Clusters of galaxies are the largest known gravitationally bound structures in the Universe. At the point when clusters collide, they create merger shocks on cosmological scales, which change most of the portion of the kinetic energy carried by the cluster gaseous halos into heat.
Recently, an international team of astronomers has announced the discovery of two clusters at the verge of colliding. They’re just 300-600 million years away from impact– astronomically close when you consider it as will take a billion years to merge.
This will enable astronomers to test their computer simulations, which show that in the first moments, a shock wave is created between the cluster and travels out perpendicular to the merging axis.

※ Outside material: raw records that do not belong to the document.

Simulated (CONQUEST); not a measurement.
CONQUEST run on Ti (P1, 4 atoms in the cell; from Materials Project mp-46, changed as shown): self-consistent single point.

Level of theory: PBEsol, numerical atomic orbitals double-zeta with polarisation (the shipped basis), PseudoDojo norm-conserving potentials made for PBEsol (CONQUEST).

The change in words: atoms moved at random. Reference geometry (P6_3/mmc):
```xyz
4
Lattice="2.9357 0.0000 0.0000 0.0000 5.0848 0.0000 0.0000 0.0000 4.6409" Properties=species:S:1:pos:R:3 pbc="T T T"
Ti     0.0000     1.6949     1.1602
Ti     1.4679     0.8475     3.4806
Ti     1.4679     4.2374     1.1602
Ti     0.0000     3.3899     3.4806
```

RIKEN-researcher and first author Liyi Gu said, “X-ray and radio images of these clusters show the first clear evidence for this type of merger shock. The shock created a hot belt region of 100-million-degree gas between the clusters, which is expected to extend up to, or even go beyond the boundary of the giant clusters. Therefore, the observed shock has a huge impact on the evolution of galaxy clusters and large-scale structures.”
ICRAR-Curtin’s Dr. Huib Intema, from the team who found the cluster, says, “they are planning to collect more snapshots to ultimately build up a model describing the evolution of cluster mergers.”
“Radio observations at very low frequencies provide a unique view on these clusters, in this case pinpointing the locations of old radio jets that light up again due to the merger. Australian-based radio telescopes like the Murchison Widefield Array (MWA) and the future Square Kilometre Array (SKA) are particularly sensitive to these signposts. Mapping out the whole radio sky will inevitably lead to the discovery of even more of these systems. This will help us to complete our understanding of the role of merger shocks in the formation of the largest structures in the Universe.”
The team studied the colliding pair during an observation campaign carried out with three X-ray satellites (ESA’s XMM-Newton satellite, the NASA’s Chandra satellite, and JAXA’s Suzaku satellite) and two radio telescopes (the Low-Frequency Array [LOFAR], a European project led by the Netherlands, and the Giant Metrewave Radio Telescope [GMRT] operated by National Centre for Radio Astrophysics of India).
The study is published in the journal Nature.